Sunday afternoon, I sat with three of my children and watched Toy Story 3 while Mr. Fantastic and Boy 1 were at a birthday party.
Pixar, we are huge fans, by the way. With four kids and a preference for intelligent and meaningful movies without potty-humor content or curse words, yours are our favorites.
A family of six practically has to take out a loan to go to the movies these days, but we shell out the big bucks, buy the popcorn, and make a grand night of it every time one of your movies comes out.
(We love you, is what I am trying to say.)
Sunday was the second time I had seen Toy Story 3- the first time was in the theater. I vaguely recalled crying at some point, but it was a hazy memory and I dismissed the thought that maybe I was a little too tender emotionally to handle this animated film. My grandmother is not doing well, so I knew Up would have done me in, but surely I was stable enough for this latest installment in the Toy Story narrative.....
THEN ANDY GAVE ALL HIS TOYS AWAY.
I died. Dead. I was dying a thousand deaths inside, confronted with the pain of lost childhood: mine that is long gone, my children's that is slipping through my hands like sand.
My heart reached for the three little people planted solidly on the sofa around me, and their love ran through the grasp of my memory and out onto the beach of a lifetime that holds all my days with them as well as the coming days without them.
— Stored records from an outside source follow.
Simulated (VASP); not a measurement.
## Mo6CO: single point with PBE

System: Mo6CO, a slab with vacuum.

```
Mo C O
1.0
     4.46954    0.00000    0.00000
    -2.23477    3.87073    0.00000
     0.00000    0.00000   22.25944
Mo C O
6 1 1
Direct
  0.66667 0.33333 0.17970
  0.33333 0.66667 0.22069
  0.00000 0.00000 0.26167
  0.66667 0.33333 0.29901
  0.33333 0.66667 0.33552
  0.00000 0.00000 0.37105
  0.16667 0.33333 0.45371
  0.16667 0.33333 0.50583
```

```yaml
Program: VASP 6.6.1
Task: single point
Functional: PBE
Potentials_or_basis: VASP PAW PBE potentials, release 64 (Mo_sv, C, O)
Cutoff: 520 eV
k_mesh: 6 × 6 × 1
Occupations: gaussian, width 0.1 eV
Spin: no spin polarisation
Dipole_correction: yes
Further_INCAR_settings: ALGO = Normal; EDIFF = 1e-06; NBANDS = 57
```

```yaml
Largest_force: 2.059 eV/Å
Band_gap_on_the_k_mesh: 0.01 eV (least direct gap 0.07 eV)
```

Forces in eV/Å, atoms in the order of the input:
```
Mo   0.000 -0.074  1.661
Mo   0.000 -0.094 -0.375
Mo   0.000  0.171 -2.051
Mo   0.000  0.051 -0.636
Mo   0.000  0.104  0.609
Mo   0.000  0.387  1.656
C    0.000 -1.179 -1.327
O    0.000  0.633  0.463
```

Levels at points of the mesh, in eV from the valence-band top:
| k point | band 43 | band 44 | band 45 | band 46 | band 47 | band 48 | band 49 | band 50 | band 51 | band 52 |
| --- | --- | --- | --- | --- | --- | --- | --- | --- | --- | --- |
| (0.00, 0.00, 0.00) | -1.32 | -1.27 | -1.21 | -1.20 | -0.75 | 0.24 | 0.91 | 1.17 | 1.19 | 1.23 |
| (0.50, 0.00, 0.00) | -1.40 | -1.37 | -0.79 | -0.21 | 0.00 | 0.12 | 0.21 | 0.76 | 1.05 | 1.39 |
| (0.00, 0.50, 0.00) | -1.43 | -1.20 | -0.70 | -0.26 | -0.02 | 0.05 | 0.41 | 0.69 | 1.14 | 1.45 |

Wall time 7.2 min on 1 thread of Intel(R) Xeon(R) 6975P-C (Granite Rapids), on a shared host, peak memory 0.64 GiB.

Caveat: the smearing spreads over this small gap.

How did this movie make me suddenly know that the present slips silently away into a vast, distant, and misty place we pertly label as the past?
Oh, Pixar, what are you doing to me??!!
I am Andy. My children will be Andy. We are all ANDY! This is horrible!!!
Even worse, were the non-chalant, unaffected faces of my precious babies staring at what I considered to be a display of horror in front of us.
Dear Lord, they don't even know what is happening to them.
Maybe it is better that way. Who could bear growing up if they really knew the way the magical time of childhood is gone much sooner than anyone expects? Maybe it's good that we don't know we are Andy too soon in life.
Honestly, in Toy Story 3, Andy doesn't even realize that he is Andy. He just kind of stares at Woody with wistful eyes, then hands him over to Bonnie with a sigh. It seems so heartless.
"Poor Bonnie," I thought. "How will she ever be able to give Woody away someday??"
But we all do it, don't we? We grow up and live the dreams of college, wedding dresses, first cars, first jobs, first homes of our own, trips to far-off places, first babies, and on and on the dreams of tomorrow pull us away from the beauty of yesterday.
Now that I think about it, Andy even seemed happy to see her playing with Woody.
Oh, no. A new truth that I can hardly bear is materializing in my understanding: We pass it all on.
We really do, don't we? We pass on the joy, the love, the beauty of a life lived for the sake of others. This is how we are able to endure the loss of our pasts; watching the beauty replay in the lives of those we love sacrificially.
Oh, Pixar, you have done it to me again. You wanted me to die today.
You wanted me to die so that I would say yes when my kids asked to play UNO again. You wanted me to be haunted by Woody's face when he looks at Andy for the last time, so I would put down my phone and read the one zillion books my four year-old just handed me. You killed me with your beautiful story because you don't want my kids growing up and crying to songs like "Cats in the Cradle", or telling me off for missing all the best days of their childhood because I was too busy at the computer, too distant with my brain in a book, or too busy with all this work I have to do.
My heart is shredded by your film in an intelligent, meaningful, no-potty-humor way. It is horrible and it is wonderful, the way you compressed the weightiness of life into two hours of animated film. But you wound in love, Pixar. I suppose I can appreciate that.
Please keep killing me with your films. You make me a better mom, and my kids need that. Maybe the whole world needs that, really.